Lemony Snicket's A Series of Unfortunate Events (2004) [2004 Week]

Lemony Snicket's a Series of Unfortunate Events (2004)
Starring Jim Carrey, Liam Aiken, Emily Browning, Billy Connolly, Meryl Streep, Timothy Spall
Director of Photography: Emmanuel Lubezki
Music by Thomas Newman
Edited by Michael Kahn
Written by Robert Gordon
Directed by Brad Silberling
Rating: 6,5 out of 10

Lemony Snicket’s A Series of Unfortunate Events is awkward, but not in the way it wants to be. It wants to be Tim Burton-awkward, with strange characters in a weird world full of unusual locations, visual effects and props. And it has all of those ingredients, but its tone is what is really strange about it. It’s supposed to be a comedy, but I personally didn’t think it was very funny. Jim Carrey is so over-the-top and so much of the movie focuses on him that it’s almost distracting, like a one-man-show. I can’t really put my finger on it, but the movie didn’t work for me. I’m not even sure what its intended audience is as many jokes are not for kids but overall the movie isn’t all that appealing for adults either.

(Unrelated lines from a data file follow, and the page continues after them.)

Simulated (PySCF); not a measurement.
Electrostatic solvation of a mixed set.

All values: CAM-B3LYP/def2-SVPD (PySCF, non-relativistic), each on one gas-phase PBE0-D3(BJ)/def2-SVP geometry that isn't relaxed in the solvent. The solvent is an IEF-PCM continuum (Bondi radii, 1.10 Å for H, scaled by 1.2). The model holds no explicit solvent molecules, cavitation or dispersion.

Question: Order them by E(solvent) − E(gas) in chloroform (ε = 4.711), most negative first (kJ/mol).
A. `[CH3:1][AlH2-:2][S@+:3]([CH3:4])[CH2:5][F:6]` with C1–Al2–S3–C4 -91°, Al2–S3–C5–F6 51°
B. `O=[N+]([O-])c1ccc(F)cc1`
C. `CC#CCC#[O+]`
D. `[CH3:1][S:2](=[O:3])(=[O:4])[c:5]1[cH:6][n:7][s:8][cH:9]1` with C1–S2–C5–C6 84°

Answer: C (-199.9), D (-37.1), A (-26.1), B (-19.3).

The movie deals with some serious and dark subject matters. The whole movie starts with a "satire” of a typical children’s movie only to make clear that this is a different kind of movie, a dark one. Again, I don’t know why, but the winkiness of this bothered me because I felt like the movie doesn’t have anything really to say. I don’t like idyllic children’s stories either but what is the alternative? Dark and fucked up children’s stories? If they are well done, why not. But this seems to be dark and edgy just for the sake of it.

We have three kids (Liam Aiken, Emily Browning and Kara and Shelby Hoffman) whose parents suddenly die in a fire. This setup already includes some issues I found problematic. The narrator tells us that we can’t imagine how they felt if we haven’t lost anyone. Fair enough. But the movie never tries to make us understand. The children all seem completely detached, no tears, not even a sad face, just those uncanny adult stares they wear throughout the movie. They seem completely detached from their emotions and it is maybe not surprising that we never see their parents or their emotions. They seem completely absent even before they die and so it’s not surprising that their children are typical victims of our detachment culture. The movie observes that well but never comments on it in any way, making it unclear if it is aware of it or just accepts it as the way things are.

And then Jim Carrey appears as Count Olaf and takes the movie over. It’s a really odd moment because it so clearly is Carrey trying to give the best show ever. Anyway, when he asks the kids why they look so grim they say it’s because their parents just died. There is this moment where he expresses he is sorry, corrects himself and gives it another try. This was a moment where Carrey fell out of his role and they kept it in the movie but this moment is so symbolic for the whole movie. The kids don’t look grim and he doesn’t feel sorry because no one in this movie shows any kind of emotions. Or, if there are emotions, they are totally overdone and obviously just played and not felt. We are supposed to dislike Olaf for pretending so much but he just pretends because he is as detached as everyone else.

No, the main thrust of the story comes from Olaf trying to kill of the kids to get their inheritance. What follows is him trying to murder them in creative ways and then the foster parents they end up with. Does this sound like fun? It isn’t, I think. One problem is that you’re never entirely sure if you’re supposed to like the new parents better than Olaf. Or what you are supposed to think of Olaf in the first place. He acts like a villain but he is also (supposedly) entertaining. The other parents (Billy Connolly and Meryl Streep) seem somewhat better but are still so eccentric and only mildly concerned about the kids that it is hard to root for them (and since they are killed off, we don’t really miss them anyway).

So what is the intention of the movie? What does it want to tell kids? That you shouldn’t trust adults? That doesn’t really make sense. That you shouldn’t trust suspicious adults? That would be a weird thing, too, especially since the kids in the movie never trust Olaf for a second, so there is not really a lesson here. That, as a kid, you shouldn’t think you’re stupid because if you only use your knowledge and skills and ideas, you can even beat a villain like Olaf? Well, you see the appeal of this lesson, right? And it’s not a bad lesson per see because kids are underestimated all the time and the kids here are extremely intelligent and capable of coming up with elaborate ideas. But in a movie so void of emotions to have a lesson that is all about reason and thought, the lesson ultimately is that you really don’t need your emotions after all. In the end, the kids are alone, having to live by themselves (which is seen as a good thing, because they’re “independent”) and living with the fantasy image of their parents that they never had in reality. It’s a story about detached kids embracing their detachment and never opening their vault of emotions. They have to get used to living only with the shadows of their parents, so that they also live with only a thin surface of themselves. I don’t think that’s a lesson kids need to learn in our culture because it’s instilled in them from the get-go.